You know why they call it a pound cake? They say it’s because you use a pound of all the ingredients, which is uh… you… no. Not really. For example, Martha Stewart uses nine eggs in hers, and that, well… nine eggs?! Are you insane?! (I’m sorry, Martha, but nine eggs is too much). Anyway, I’m going to tell you my mom’s recipe for the classic pound cake, with a lazy twist. I say lazy, but I found it out by being impatient and forgetful and skipping steps. I know… but it’s good, trust me, you’ll thank me later.
First of all, you’ll need the ingredients, which yield two regular cake tins:
4 Eggs (medium or large)
1 cup Soft or Melted Butter
2 cups Sugar
1 tbs. Vanilla Sugar
2 tsp. Baking Powder
1 tsp. Baking Soda
3 cups Flour
1 cup Milk
Like all pound cakes and even certain baking doughs and batters, you have to add the flour and milk, then gradually, sift the flour, add a little milk at a time, then separate the yolks from the egg whites, beat the egg whites into a rigid foam and then combine the two mixtures carefully with a flat spoon from bottom to top slowly… until you die a little inside.
Fuck that. Listen.
Put ALL the ingredients together and mix (with a mixer…) until you get an even, homogeneous batter, which you will then pour into your two baking-paper-lined cake tins, half way, and chuck ‘em in the oven you’ve preheated, no doubt, at 180℃, on the middle tray.
You can check on your babies after about 40 minutes, see how they’re doing.
They’ll turn golden brown, and the top will crack and you have to let them sit until the inside of the crack has browned as well. Then they’re done.
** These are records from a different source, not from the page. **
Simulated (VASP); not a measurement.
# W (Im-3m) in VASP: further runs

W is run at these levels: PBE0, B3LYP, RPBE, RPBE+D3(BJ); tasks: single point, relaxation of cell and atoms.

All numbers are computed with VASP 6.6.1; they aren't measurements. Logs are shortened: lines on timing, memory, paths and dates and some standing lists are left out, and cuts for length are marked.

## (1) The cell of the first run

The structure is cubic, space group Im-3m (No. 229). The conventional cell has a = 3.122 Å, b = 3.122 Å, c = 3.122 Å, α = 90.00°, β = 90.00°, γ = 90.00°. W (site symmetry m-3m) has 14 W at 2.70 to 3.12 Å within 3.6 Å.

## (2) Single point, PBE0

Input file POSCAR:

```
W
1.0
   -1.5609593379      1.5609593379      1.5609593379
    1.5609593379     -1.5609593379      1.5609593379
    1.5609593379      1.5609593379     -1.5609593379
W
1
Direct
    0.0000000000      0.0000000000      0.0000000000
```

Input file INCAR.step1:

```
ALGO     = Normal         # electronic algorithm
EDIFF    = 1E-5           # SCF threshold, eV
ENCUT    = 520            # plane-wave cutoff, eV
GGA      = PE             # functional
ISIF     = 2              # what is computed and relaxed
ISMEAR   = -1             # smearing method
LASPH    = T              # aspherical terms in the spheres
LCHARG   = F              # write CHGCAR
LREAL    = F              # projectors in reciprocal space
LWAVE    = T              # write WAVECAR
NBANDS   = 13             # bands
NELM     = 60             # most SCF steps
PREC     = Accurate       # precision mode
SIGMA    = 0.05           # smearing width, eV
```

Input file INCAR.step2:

Take the two loaves out and let them cool for five to ten minutes in their trays, then lift them out of their trays by their paper “handles”, and finally, gently remove the paper.
You should let them cool for a bit under a dry cloth if you can control yourself.
And even after cutting a few slices, if you’re that disciplined and won’t eat the whole thing, cover it back with the cloth so it won’t dry up as fast.